The Lord Ordinary ( Dewar) on 17th March 1910 granted the prayer of the note of suspension and interdict and decerned.

Opinion.—[ After summarising the averments and the agreement]. — “He [the respondent] founds upon the case of The General Bitlposting Company, Limited v. Atkinson, 1909 AC 118.

In that case a firm of billposters agreed with their manager that he should hold office subject to termination at twelve months' notice by either party and with a restriction on his right to trade after its termination. The employers wrongfully dismissed him without notice. It was held that he was entitled to treat the dismissal as a repudiation of the contract and to sue for damages for the breach, and was no longer bound by the restriction on trade. The ground of judgment is set forth in Lord Robertson's opinion, who says at p. 121—‘The respondent's position in entering the contract is a very intelligible one. He says, “I am a billposter and I desire occupation either on my own account or in the service of others. If I enter the employment of others I am willing to give up the right to trade on my own account to the extent specified in this agreement. I do not desire to have it both ways.” The claim of the appellants, on the other hand, as now put forward, is that, taking him at his word, as they expressed in the contract, and getting his services, they are to be entitled both to deprive him (against the contract) of the right to serve them and also of the right to serve himself.’

But in this case there is no stipulation that the respondent is to hold office subject to one year's notice. On the contrary, it is agreed that the agreement shall terminate on 28th February 1910 without notice on either side. The true meaning of the contract is I think this—the respondent agreed that if the complainers employed him for one year, viz. from 1st March 1909 to 28th February 1910, he would give up the right to trade on his own account to the extent specified in the agreement. They did employ him for a year, and thus acquired the right to restrain him from competing with them in business, and it cannot I think be assumed that they deprived themselves of this right because they retained the respondent in their employment beyond the period of the agreement. Even if I assume that the agreement was tacitly renewed for another year, the relationship of parties could only be regulated by the old terms so far as they are applicable ( Nelson v. Mossend Iron Company, 13 R. (H.L.) 50), and if I am right in the view that at 28th February 1910 the complainers acquired the right to prevent the respondent competing with them in business until 28th February 1913, it is clear that clause 7 does not apply. And further I think it appears from the correspondence, which the respondent has lodged in process, that the complainers refused to agree to retain him in their service on the footing that they had not the right to restrain him from competing with them, as he admits he is now doing.

In these circumstances, I am of opinion that the respondent has not set forth any relevant or sufficient averments to entitle him to the proof which he asks, and I accordingly repel the defences, and grant interdict as craved.”

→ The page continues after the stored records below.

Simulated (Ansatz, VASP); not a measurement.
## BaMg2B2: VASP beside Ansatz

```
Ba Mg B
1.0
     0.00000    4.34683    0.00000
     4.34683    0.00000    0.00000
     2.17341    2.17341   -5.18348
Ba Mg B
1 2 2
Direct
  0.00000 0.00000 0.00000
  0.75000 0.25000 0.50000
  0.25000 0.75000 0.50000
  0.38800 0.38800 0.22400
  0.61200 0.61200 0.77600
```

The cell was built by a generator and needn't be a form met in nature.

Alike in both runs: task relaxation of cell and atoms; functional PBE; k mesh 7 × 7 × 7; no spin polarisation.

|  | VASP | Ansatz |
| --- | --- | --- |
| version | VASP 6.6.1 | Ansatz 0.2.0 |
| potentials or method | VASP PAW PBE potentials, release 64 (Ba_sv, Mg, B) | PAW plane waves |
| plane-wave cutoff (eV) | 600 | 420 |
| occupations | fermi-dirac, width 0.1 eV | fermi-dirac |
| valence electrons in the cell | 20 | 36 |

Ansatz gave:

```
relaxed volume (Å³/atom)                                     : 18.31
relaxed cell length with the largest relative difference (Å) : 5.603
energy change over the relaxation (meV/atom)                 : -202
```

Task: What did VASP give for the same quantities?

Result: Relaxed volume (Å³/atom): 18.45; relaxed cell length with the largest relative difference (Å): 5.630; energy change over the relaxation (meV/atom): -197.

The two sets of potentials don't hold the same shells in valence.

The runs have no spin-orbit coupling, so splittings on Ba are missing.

The respondent reclaimed, and argued — Where there was a contract of yearly service, and the servant continued after the termination of the year in the master's employment, that inferred tacit relocation— Tait v. Mackintosh, February 26, 1841, 13 S.J. 280; Fraser, Master and Servant (3rd ed.), p. 58—and the inference could be the more clearly drawn where, as here, not only did the employment involve the servant's making contracts for the yearly stock, but where these had actually been already made— Stevenson v. North British Railway Company, July 20, 1905, 7 F. 1106, 42 S.L.R. 768. The present was a clearer case for the application of tacit relocation than Stevenson, for here the relationship was undoubtedly that of master and servant. That continuance in the service

Page: 760

involved a renewal of the contract, and therefore a further engagement for a period of a year appeared on considering the counterpart in the agreement; for if the respondent had without further agreement continued for three years more in the complainers' service, they would not then have admitted that he was free to commence at once a competing business in Edinburgh. The contract had been broken by the complainers, and by their breach the respondent was freed from his obligations — General Billposting Company, Limited v. Atkinson, [1909] AC 118. The respondent ought to be given an opportunity of proving that employment such as his was always or usually by the year.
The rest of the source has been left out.